There are lots of people for whom this calculus has no relevance — like any owner who is happy with his home and sees need to move, and can therefore enjoy the fruits of ownership for many years without worrying about what the market may be doing in any particular year.
i wouldn’t get too caught up in the common charge payments in Brooklyn. we have the biggest apartment in our condo (about 2000 sq ft) and pay all of $256 per month. most common charges aren’t all that high. also, as pointed out here on stoner many times, we really are not seeing tons of foreclosures in the our city. in our building, there are some rented units, and it’s quite easy to rent out your unit before you’d end up in foreclosure.
Mopar, that mortgage interest you no longer have to pay is sitting in your bank acct – earning interest the whole yr vs. waiting to realize the benefit on the tax return on April 15th.

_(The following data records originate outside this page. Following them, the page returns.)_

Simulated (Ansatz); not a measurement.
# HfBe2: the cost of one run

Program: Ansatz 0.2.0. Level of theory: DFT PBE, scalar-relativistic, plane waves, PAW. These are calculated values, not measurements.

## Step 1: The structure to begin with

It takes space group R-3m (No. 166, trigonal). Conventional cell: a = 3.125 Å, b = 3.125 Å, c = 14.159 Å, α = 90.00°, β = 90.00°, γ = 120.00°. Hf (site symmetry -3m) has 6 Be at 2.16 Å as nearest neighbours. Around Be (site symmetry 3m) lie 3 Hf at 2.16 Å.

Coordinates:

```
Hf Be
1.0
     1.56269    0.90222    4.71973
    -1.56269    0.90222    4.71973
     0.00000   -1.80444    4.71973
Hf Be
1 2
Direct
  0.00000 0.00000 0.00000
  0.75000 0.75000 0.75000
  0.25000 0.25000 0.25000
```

And BHO, I have to disagree with the idea that renters will save enough money after interest rates shoot up to make up the difference. My tax bill was $4,000 extra this year and probably $3,000 of that was the loss of the mortgage interest deduction since I sold my coop. That’s most of my discretionary income! I’m not going to be able to save anything this year — assuming I even still have a job. Waaaaaaaaaaaaaaaaaaaaaaaaaaaaaaaaaa!